Obama’s “Green” Agenda Means Pink Slips for Many American Workers

With the latest jobs numbers showing that unemployment rose again for August to an alarming 9.6 percent and the workforce lost another 54,000 workers, how can it be that the Obama Administration still doesn’t get it?

“We are taking actions,” said Labor Secretary Hilda Solis in a video address released on Labor Day, “that have meaning today and tomorrow.”

Those “actions” are the costly stimulus programs; the “tomorrow” is the “clean” energy that, as Ms. Solis said, will “reenergize the American manufacturing sector.”

Ms. Solis:

I’ve long believed that green jobs can be great jobs, and jobs every American can take advantage of. Green jobs can be a new and exciting pathway to the middle class and these jobs will not be outsourced.

But believing isn’t seeing.

Rather than creating the 800,000 new jobs by 2012 as President Obama promised, the “green” energy initiative is destroying jobs, as Greenwire describes here (subscription required for link access):

General Electric Co.’s last major American factory producing regular incandescent light bulbs is closing this month, showing that a push to produce greener products could cost jobs in the United States.

The plant’s closure stems from a 2007 energy measure passed by Congress that effectively banned ordinary incandescent bulbs by 2014, forcing most U.S. homes to switch to more energy-efficient ones. There will be energy savings and reductions in greenhouse gases, but the measure also sent bulb manufacturing overseas, largely to China. Production of compact fluorescents, or CFLs, requires more hand labor, which makes production in China cheaper.

The remaining 200 workers at the GE plant in Virginia will lose their jobs. Many are worried they won’t be able to find new work.

“Everybody’s jumping on the green bandwagon,” said Pat Doyle, who worked at the plant for 26 years. But “we’ve been sold out. First sold out by the government. Then sold out by GE.”…

News of job losses from a costly “green” government program that was supposed to create jobs is hard to swallow. But now comes a report showing that energy-efficient lighting is likely to increase energy consumption, not the reverse. This from my favorite blogger James Gattuso (and—for complete disclosure—also my husband) in “And Then There Was Light: Will Energy-Efficient Light Bulbs Increase Energy Use?”:

It seemed so simple: To reduce energy use, Americans must abandon the old-fashioned incandescent light bulb in favor of new energy-efficient lighting. Congress even passed legislation in 2007 mandating a phase-out of the familiar “Edison” bulb in the name of saving energy.

Now comes a study concluding that energy-efficient lighting will likely increase energy use. The study, sponsored by Sandia National Laboratories in New Mexico and funded by the U.S. Department of Energy, is based on the observation that the percentage of gross national product spent on artificial lighting has remained remarkably constant for the past three hundred years. Instead of using advances in technology to reduce expenditures on energy, individuals have consistently opted to take advantage the lower costs made possible by those advances to increase the light around them.
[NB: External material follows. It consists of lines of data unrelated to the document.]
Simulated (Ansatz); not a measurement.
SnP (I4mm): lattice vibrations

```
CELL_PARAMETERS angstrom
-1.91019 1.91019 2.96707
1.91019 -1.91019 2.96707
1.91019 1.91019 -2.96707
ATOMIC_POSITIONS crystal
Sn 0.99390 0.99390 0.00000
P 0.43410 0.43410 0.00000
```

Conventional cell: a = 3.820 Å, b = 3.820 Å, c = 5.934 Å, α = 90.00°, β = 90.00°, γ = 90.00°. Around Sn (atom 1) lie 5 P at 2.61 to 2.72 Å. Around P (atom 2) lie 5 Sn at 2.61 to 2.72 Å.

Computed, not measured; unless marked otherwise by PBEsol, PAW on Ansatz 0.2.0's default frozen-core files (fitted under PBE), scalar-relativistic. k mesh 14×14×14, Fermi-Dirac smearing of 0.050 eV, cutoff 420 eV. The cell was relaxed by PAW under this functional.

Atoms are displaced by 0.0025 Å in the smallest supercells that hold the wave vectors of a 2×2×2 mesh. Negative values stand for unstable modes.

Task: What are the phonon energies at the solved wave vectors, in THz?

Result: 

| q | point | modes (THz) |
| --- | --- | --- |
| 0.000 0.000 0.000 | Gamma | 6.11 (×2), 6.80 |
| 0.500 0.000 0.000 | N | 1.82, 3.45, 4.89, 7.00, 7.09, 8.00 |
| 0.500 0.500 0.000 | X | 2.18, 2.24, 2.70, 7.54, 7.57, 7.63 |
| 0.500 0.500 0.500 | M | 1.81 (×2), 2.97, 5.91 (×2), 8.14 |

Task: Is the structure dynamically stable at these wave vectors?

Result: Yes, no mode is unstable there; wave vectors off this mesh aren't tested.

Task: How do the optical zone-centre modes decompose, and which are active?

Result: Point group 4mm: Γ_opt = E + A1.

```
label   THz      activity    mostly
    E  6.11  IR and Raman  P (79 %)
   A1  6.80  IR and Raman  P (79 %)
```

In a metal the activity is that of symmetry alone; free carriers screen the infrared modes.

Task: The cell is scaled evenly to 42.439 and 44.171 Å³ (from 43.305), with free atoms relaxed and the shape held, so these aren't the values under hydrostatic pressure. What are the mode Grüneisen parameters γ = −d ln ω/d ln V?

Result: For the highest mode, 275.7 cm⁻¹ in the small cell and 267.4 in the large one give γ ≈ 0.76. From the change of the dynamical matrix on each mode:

The same result is likely with new technologies, the new study’s authors find, focusing particularly on solid-state lighting technologies such as light-emitting diodes (LEDs). The increase in energy use may be substantial. The report estimates that the total consumption of light could increase by a factor of 10 over the next two decades. And the amount of energy used to produce that light could double.